Usage

There are three different ways to use YQL. The public endpoint can be used to query public tables. Oauth is used to provide access to the private endpoint which uses both two-legged and three-legged oauth.

First let’s take a look at how we can access the data returned from a query. After that we’ll look at differences between the Public and Private endpoints.

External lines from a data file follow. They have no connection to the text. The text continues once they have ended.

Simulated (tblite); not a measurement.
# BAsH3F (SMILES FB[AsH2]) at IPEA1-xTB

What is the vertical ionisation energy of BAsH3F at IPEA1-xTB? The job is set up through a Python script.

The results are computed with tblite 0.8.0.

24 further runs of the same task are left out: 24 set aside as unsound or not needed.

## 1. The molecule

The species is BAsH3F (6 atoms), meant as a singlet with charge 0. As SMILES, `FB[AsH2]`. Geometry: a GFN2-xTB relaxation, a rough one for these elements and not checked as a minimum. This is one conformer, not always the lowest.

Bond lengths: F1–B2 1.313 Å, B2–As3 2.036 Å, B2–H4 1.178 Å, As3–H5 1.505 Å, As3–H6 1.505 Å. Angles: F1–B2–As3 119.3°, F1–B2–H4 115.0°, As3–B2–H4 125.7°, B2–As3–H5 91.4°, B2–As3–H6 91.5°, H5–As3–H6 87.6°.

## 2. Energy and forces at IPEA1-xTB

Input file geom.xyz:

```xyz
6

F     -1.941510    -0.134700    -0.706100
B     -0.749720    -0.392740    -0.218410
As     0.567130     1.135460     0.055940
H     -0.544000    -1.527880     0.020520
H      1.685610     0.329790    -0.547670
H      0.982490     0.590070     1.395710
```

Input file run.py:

Accessing the data returned from a query

Here’s a basic query

>>> import yql
>>> y = yql.Public()
>>> res = y.execute("use 'http://yqlblog.net/samples/search.imageweb.xml' as searchimageweb; select title from searchimageweb where query='pizza' limit 3")

When the query is successful a YQL object is returned. (New in 0.3)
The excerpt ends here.